What a year for Bafana

2010-12-18 00:00

BAFANA Bafana began the year ranked 85th in the world and clawing their way back from a disastrous two-year period under Joel Santana. The hosts were rank outsiders to reach the second round of the World Cup.

Carlos Alberto Parreira had returned in November and begun with none-too-promising goalless draws against Japan and Jamaica. Slowly, though, Bafana gathered momentum under Parreira, especially as the effects of training camps in Brazil and Germany began to show.

By June, the team had notched some impressive results, though their ranking had only crept up to 83rd. Still there was optimism and a wave of support for the national team that culminated in 200 000 people flooding the streets of Sandton for a pre-World Cup parade when 50 000 had been expected.

Unfortunately, though, it was too little too late. A 1-1 draw against Mexico was promising before the 3-0 disaster against Uruguay. The 2-1 win over France was an outstanding performance against a team in disarray, though a world-class line-up nonetheless.

Buoyed by their competitive performance at the World Cup, Bafana’s impressive results continued under the man tasked with leading the team to the 2014 World Cup in Brazil, Pitso Mosimane. They have ended the year 34 places higher in the world rankings than at the start of 2010, in 51st.

The position Bafana are in now was where they would have liked to have been in June, on the eve of hosting the world’s greatest tournament. South Africa can now only wish that things had gone better under Santana after a promising Confederations Cup in mid-2009, where Brazil and Spain were run close. Instead the team went into freefall.

If, after the Confed, Bafana had continued to progress up the rankings, they could have come into the World Cup in a more buoyant, solid state of confidence rather than having the distinct feeling that they had been playing catch-up, and then some, in Parreira’s seven-month “rescue operation” preparation.
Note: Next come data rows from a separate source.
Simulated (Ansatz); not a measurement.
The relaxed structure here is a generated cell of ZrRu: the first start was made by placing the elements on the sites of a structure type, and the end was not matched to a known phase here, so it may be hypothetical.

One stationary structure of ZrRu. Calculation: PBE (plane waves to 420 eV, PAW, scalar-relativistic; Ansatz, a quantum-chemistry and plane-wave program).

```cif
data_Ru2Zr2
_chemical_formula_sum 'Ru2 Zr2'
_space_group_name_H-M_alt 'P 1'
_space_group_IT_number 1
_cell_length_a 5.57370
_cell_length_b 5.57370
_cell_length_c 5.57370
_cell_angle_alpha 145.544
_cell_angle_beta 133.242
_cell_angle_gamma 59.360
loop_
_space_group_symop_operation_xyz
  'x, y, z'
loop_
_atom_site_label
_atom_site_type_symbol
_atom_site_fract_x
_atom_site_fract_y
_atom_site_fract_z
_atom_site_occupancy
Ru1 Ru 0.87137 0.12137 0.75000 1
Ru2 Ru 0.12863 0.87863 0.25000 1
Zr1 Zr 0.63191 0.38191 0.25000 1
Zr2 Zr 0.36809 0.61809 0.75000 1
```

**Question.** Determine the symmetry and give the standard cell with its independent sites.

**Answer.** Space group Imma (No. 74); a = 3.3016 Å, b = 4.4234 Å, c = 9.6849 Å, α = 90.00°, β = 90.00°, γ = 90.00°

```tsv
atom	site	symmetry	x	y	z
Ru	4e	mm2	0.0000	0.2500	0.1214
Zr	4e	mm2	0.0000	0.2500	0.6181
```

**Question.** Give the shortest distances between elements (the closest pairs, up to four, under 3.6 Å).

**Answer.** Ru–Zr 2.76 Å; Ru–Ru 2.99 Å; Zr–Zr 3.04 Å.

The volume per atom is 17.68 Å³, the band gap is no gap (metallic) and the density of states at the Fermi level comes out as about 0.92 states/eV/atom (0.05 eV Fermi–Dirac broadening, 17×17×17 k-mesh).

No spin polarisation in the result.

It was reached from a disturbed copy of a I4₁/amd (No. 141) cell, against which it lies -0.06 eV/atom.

One can only wonder what might have been had Parreira not had to vacate the job due to his wife’s illness in February 2008, just weeks after his best result in his first stint, a 3-0 friendly win over Paraguay in Pretoria that was no fluke and certainly suggested the team were on the right track under the former World Cup winner.

After a year in which Bafana have lost just twice and risen to just outside the top 50, there is no doubt there is new life in the national team after a half-decade in the doldrums, where the low point was a failure to score a goal, losing all three games, at the 2006 African Cup of Nations in Egypt.

But it is a fragile rebirth, and one that will need constant care and nurturing if it is to bear fruit. If the SA Football Association could finally get its development house in order that would also benefit Mosimane greatly in his task.

Their last result of the year — a 1-0 defeat against USA where the South Africans’ build-ups were abysmally slow and over-elaborate — was a stern warning to Bafana that there is still so much work left to do. A USA B team’s goal was scored by 17-year-old Juan Agudelo, highlighting the differences in depth between the two former World Cup hosts.

Has a 17-year-old ever scored for South Africa? Certainly not since isolation. USA ploughed their 1994 World Cup windfall into development and structures, and that’s why they have grown in strength since. They reached the second round as hosts and this year again, but there is no doubt which was the more quality line-up between the class of 1994 (Alexi Lalas, Cobi Jones etc …) and 2010 (Landon Donovan, Clint Dempsey).

Still, 2010 definitely has given Bafana something to build on. The South Africans played 17 official matches, winning nine, drawing six and losing two. They scored 26 goals and conceded 10. Only once, against Uruguay, did the team concede more than a single goal in a game.

Admittedly, some of their wins came against mediocre opposition, and a 4-0 victory over Thailand and 5-0 thrashing of Guatemala have inflated the “goals for” column. But there were also some quality sides beaten — France, Denmark, Colombia and Ghana. Draws against Paraguay in Asuncion, Bulgaria in Soweto and Mexico in the entertaining World Cup opening match also show how much more competitive South Africa were in 2010 compared to recent history.

The defeat by Uruguay showed the difference between a friendly and a World Cup game against quality opposition. It did not help Bafana that they had drawn the surprise package of the tournament in Group A — no one could have predicted that Uruguay, then ranked 16th, would reach the semi-finals, inspired by player of the tournament Diego Forlan. And of course the hosts hardly needed refereeing decisions to go against them too — a 1-0 defeat at Loftus would have left the second round far more attainable.

But the South Africans still found themselves in with an improbable outside chance at 2-0 up against 10-man France at the break in Bloemfontein, needing two more goals to progress.

In the end it was not to be. It was, in some ways, a year of unbearable disappointment for Bafana and the millions across the cultural spectrum who supported them, becoming the first World Cup hosts to exit in the first round. But it has also been a year of hope. A national team that had become an embarrassment were competitive again.

Most importantly, after lows that saw as few as 5 000 people watch a friendly against Serbia in Atteridgeville in 2009, South Africans are in love with the national team again — many for the first time.

It’s an opportunity that would be foolishly spurned.